Josh Tulkin of the Chesapeake Climate Action Network argues that every turbine “ramps down” the use of coal or natural gas.

Even so, Webb argues, it’s important to first determine what the “actual benefits” and “environmental tradeoffs” would be. “It would be careless for Virginia to pass any sort of renewable energy portfolio standards without first conducting an objective study,” he says.

Webb admits he dislikes “the tone of the debate” where anyone who raises questions “is called a NIMBY.” The NAS study, he says, is “a chance for objectivity.”

Albemarle County resident Mitch King, who sells an array of renewable energy sources from his home business, Old Mill Power Company, and who grilled wind opponents during the SCC hearings in Monterey, doesn’t think Webb can be objective in this case– because of his activist stance in opposing Highland County’s wind farm.
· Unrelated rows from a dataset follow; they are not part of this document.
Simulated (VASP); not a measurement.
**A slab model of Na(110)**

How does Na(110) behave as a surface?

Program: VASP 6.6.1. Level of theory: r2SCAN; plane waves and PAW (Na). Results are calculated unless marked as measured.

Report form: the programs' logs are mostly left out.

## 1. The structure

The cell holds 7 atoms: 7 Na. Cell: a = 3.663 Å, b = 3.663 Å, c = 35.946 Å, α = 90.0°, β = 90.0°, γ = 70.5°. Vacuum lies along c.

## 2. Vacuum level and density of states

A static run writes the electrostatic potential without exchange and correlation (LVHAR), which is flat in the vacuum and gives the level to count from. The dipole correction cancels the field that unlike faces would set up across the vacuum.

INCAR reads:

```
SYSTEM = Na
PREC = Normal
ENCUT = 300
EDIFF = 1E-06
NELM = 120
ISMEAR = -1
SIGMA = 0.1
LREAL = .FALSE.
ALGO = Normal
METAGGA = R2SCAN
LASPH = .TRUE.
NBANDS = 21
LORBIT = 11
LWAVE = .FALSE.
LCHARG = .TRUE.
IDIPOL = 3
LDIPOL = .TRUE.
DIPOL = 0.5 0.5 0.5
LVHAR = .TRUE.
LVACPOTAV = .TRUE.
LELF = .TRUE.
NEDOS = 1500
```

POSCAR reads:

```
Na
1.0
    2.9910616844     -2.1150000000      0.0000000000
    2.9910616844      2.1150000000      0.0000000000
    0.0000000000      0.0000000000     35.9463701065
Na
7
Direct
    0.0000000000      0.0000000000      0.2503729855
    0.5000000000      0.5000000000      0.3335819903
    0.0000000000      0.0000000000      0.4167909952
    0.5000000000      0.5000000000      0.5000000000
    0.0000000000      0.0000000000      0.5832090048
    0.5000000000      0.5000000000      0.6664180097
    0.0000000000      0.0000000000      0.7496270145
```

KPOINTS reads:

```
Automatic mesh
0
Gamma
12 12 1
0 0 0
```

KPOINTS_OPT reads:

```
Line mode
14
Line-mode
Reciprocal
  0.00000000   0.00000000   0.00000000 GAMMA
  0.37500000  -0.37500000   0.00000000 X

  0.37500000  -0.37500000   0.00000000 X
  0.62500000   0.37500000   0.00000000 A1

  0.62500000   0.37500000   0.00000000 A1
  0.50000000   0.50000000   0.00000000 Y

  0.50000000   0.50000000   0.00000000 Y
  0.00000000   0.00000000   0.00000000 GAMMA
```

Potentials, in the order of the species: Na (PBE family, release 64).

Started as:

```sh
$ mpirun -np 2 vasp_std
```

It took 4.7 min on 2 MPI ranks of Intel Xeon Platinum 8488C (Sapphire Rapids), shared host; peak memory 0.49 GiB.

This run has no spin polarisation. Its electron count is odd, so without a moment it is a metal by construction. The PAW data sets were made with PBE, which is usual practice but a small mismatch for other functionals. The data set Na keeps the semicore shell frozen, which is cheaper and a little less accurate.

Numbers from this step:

But Webb, who has studied the effects of air pollution on streams for 25 years, disagrees. “I just question whether wind development is any kind of meaningful solution,” says Webb, “or just another problem.”

Solutions?

If not wind and a renewable energy policy, proponents of the technology ask, what solution do wind opponents offer for solving the climate and energy crises? And shouldn’t they be lobbying to hold the fossil fuel industry to the same “discriminating approach” that Webb wants applied to wind development?

“These wind energy opponents are conveniently avoiding tackling the much larger challenge of weakness in the entire energy industry,” Azua says, “and failing to address the much larger impacts caused by conventional power technologies like coal.”

Webb offers a similar, but reverse, argument. “Perhaps the biggest problem with the campaign for wind energy development is that it distracts us from real solutions,” he says. “We deceive ourselves into believing we are doing something responsible to solve our energy problem.

“I think it’s an over-simplification to view the issue as a choice between coal and wind or between foreign oil and wind,” Webb says. “Our biggest problem is ever-increasing energy consumption.” Supporting wind development, he argues, will just lead to cheap electricity that encourages more consumption.

In Virginia, electricity consumption rose 2.5 percent annually through the 1990s, much of it imported from out of state, according to the SCC. While wind now provides less than one percent of the nation’s electricity needs, it’s growing at a rate of over 24 percent annually, making it “the fastest growing source of electricity generation on a percentage basis,” according to a Government Accounting Office report.

Even though state wind maps show there are very strong wind resources along ridges and the coast, power companies have just begun to target Virginia. So have renewable energy activists who hope to bring a greater percentage of such options to the mid-Atlantic energy table.

A recent study by Virginia Tech’s Center for Coal and Energy Research, while noting practical concerns such as the variability of some Virginia winds, sounded an upbeat note on the prospects for increased wind energy in the state.

“It appears,” said the Tech report, “that the major obstacles to increased wind development will be regulatory and legal in nature rather than economic.”

Up in Monterey, where the McBrides’ wind farm is slated for two ridges to the west, tensions at the SCC hearing ran high– but not the light level. In the Highland County Elementary School gymnasium, designers had supplemented two sets of glass-paneled double doors with just a single window. And, to reduce the glare of a brilliant sun beaming outside, the SCC has papered that one window over.

Overhead, 12 metal halide lamps struggled to keep the space bright enough for the audience to see the speakers. It was so dark inside the steel shell structure that the SCC brought in two batteries of floodlights.

Larry Held of Monterey cited a famous statement by the Union of Concerned Scientists: if every U.S. family replaced an incandescent light bulb with a compact fluorescent, the nation could decrease CO2 emissions by more than 90 billion pounds annually.

“To me,” Held told the crowd of about 75, “that sure sounds a lot more reasonable than erecting these huge inefficient eyesores along our ridge tops.”

Peter Asmus, author of Reaping the Wind, points to the problem of our aging electric grid, a dinosaur in the digital age. He calls for a “smart grid,” a transmission system that can keep pace with renewable technology.

“If we could harness the wind,” Hantzmon says, “just three states– Texas, North Dakota, and Kansas– could produce all our electricity needs in the U.S.”

Highland County wind opponent Andrew Luther, speaking in Monterey on Monday, said that just one 100-square-mile array of high-tech hydrogen-infused solar dishes located in a Southeastern desert could similarly supply 100 percent of the nation’s electrical needs.

Hantzmon adds that changes in technology will continue to redefine the renewable energy field, though for now such dreams remains “a theoretical construct.”